Monday, July 16, 2007

On Last Week

Last week the Vatican released the two most important documents since "The Ten Commandments for Drivers". They were the motu proprio Summorum Pontificum (on the Latin Mass) and the CDF instruction "Responses to Some Questions Regarding Certain Aspects of the Doctrine on the Church". They are creating quite a stir.

It can be heartbreaking to see the secular media provide an outlet to detractors of the Church without presenting the alternative view. Perhaps I haven't learned my lesson yet, and should stop hoping for fairness from these sources. But what does that make me? As a born-and-bred Massachusetts boy, I identify with the Boston Globe and the Worcester Telegram. It is very alienating to imagine that these publications no longer echo my thoughts.

I have no doubts about the stances of these papers. But there is still a very deep feeling of betrayal when I see them libel my true hometown: Rome.

All that being said, I'm really happy about the two latest words from Rome. I'm not a huge fan of the Tridentine mass, but I am a huge fan of the Latin tradition within the Church. We need to be using more of it. It is the equivalent of Hebrew to a Jew. It reminds you that you are a part of something bigger, something older, something more beautiful.

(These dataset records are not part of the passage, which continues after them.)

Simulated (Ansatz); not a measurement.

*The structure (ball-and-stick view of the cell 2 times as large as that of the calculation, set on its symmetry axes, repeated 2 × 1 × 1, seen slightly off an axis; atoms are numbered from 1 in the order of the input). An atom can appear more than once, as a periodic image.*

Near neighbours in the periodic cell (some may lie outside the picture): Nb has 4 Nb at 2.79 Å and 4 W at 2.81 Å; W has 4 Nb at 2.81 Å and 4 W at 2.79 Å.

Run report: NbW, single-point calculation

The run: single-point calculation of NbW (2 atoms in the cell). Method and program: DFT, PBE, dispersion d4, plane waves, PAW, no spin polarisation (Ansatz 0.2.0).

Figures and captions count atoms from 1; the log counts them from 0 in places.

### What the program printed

And as for the document on the Churches, it is also most welcome and nothing new. We need to be bitingly clear to other Christian denominations: Christ only founded one Church. It's really nothing that wasn't said by St. Paul himself: One faith, one Lord, one Baptism. As many have said over the last week, ecumenism starts with honesty. It's not about blurring the lines so that it appears that everyone fits inside. That's called bullshit where I come from, and it doesn't help anyone.

The interesting idea that arises from the events of last week is this: how do we exist as a disliked sub-culture in a post-Christian era? Where do we find our voice to talk back to the Boston Globes and to reach out to our fellow men?

I think the answer is participation. Plant your roots firmly in this culture and start to spread out. You and I have a right to be here, and we shouldn't go down without a fight. After all, we built this house.